Lebanon began its second round of national dialogue talks yesterday, with two principal topics on the agenda: (1) Discussing the very important issue of the “national defense strategy”; (2) Postponing discussion of the very important issue of the “national defense strategy” until the third round of talks, where it will be given the highest priority once again.
These discussions are the source of much amusement to me. Why? Because everybody and their cousin feels as if they are qualified to discuss matters of national defense. Shortly after General Michel Aoun presented his proposal, several other politicians promised to counter with their own proposals at the next round of talks. One can see how Aoun might have a few ideas about national defense, but what exactly will Jumblatt, Geagea, Safadi, and whoever else jumps on the bandwagon have to contribute? Running a militia in the 70’s and 80’s does not qualify you to comment.
The biggest source of hilarity, however, is imagining how euphemism-laden these discussions must be. Given the absurdity of the entire premise in the first place — that Lebanon can have a “national defense strategy” in any sense of the term — what kinds of rhetorical acrobatics are being executed to make everyone feel like changes are actually taking place while leaving the status quo in place? For March 14th, these talks are surely nothing more than an opportunity to keep reminding the public of the fact that Lebanon has both an army and a resistance, while for March 8th, they are an opportunity to paper over this fact in some kind of an institutionally sanctioned fashion. In other words, the national defense strategy has nothing to do with national defense and everything to do with strategy… political strategy, that is.

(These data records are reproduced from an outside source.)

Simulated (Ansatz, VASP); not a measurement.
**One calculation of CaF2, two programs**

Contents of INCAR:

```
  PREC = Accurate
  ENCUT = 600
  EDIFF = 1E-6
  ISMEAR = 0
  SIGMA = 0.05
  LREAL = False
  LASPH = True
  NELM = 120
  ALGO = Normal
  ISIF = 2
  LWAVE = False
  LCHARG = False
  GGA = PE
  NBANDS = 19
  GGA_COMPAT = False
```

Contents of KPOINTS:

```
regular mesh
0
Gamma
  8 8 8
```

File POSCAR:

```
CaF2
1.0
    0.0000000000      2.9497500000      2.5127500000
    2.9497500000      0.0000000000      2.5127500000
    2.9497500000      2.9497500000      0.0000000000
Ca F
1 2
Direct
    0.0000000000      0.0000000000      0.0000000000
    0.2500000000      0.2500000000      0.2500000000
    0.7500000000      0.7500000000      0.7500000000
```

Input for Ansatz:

My friend Abbas wishes that March 14 would just shut up and admit that their “Israeli/Saudi/American supported project failed” and stop trying to meddle with matters that they don’t understand. In other words, leave the defense strategy to us, and don’t ask any questions. In fact, any kind of formalized cooperation or integration between Hizbullah and the government on matters of defense can only be in Israel’s interests, he argues, because it will turn the resistance (aka, the national defense strategy) into something more resembling an army.
Another possibility is that there is actually an element of sincerity about the national defense discussions. After all, if the Syrian-Israeli talks get anywhere, the Lebanese resistance will have to turn into something else… probably something akin to a “national guard”. Is Hizbullah setting the stage for this eventual transition?